Example of normal subgroup that contains the commutator group as a proper subgroup.

Question

In my algebra class, we went over the theorem:

Suppose that $N$ is a normal subgroup. Then $G/N$ is abelian iff $[G:G]\subseteq N$

The proof we used seemed to imply that the normal subgroup is the commutator. I know that this observation is actually meaningless, an artifact of the exact proof we used, but my professor couldn't think up an example to the contrary, neither could wikipedia, and I would like one.
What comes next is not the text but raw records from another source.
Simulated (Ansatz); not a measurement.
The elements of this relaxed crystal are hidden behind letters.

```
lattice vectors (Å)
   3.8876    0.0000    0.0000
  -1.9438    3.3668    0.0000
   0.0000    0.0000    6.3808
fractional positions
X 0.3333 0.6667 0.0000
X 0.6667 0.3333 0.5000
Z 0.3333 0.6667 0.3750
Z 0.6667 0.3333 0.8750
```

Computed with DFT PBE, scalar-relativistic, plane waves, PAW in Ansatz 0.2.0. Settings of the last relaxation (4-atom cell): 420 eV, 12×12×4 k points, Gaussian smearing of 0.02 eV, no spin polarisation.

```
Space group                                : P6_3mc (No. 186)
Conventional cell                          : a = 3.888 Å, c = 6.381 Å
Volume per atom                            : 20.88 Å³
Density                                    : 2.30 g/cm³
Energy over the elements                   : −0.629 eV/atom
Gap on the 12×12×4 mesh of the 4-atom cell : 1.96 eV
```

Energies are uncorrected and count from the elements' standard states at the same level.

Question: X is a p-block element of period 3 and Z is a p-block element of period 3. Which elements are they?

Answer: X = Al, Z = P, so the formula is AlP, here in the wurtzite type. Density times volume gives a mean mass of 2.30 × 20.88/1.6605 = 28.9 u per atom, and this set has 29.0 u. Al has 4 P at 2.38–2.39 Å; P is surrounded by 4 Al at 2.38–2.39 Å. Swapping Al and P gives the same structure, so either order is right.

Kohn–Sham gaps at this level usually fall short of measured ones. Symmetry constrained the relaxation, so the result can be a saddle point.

Just to be clear, by proper, I mean also non-trivial, rather than simply of a smaller cardinality.

Answer 1

Often one can find examples by looking at groups of small order. The quaternion group $Q_8=\{\pm 1,\pm i,\pm j,\pm k\}$ has commutator subgroup $[Q_8,Q_8]=\{\pm 1\}$. All subgroups of order $4$ contain the commutator subgroup as a proper subgroup; namely $\{\pm 1,\pm i\}$, $\{\pm 1,\pm j\}$, and $\{\pm 1,\pm k\}$. Moreover all subgroups of order $4$ are of index $2$, and hence normal subgroups.

Answer 2

What you are wanting is a group $G$ such that $G^{ab}=G/[G, G]$ has some proper, non-trivial homomorphic image (that is, the abelianisation $G^{ab}$ is not cyclic of prime order). Can you see why this is what you need?

So knowing this, examples can be conjured up easily! For example, $S_3\times\mathbb{Z}_6$ works (why?).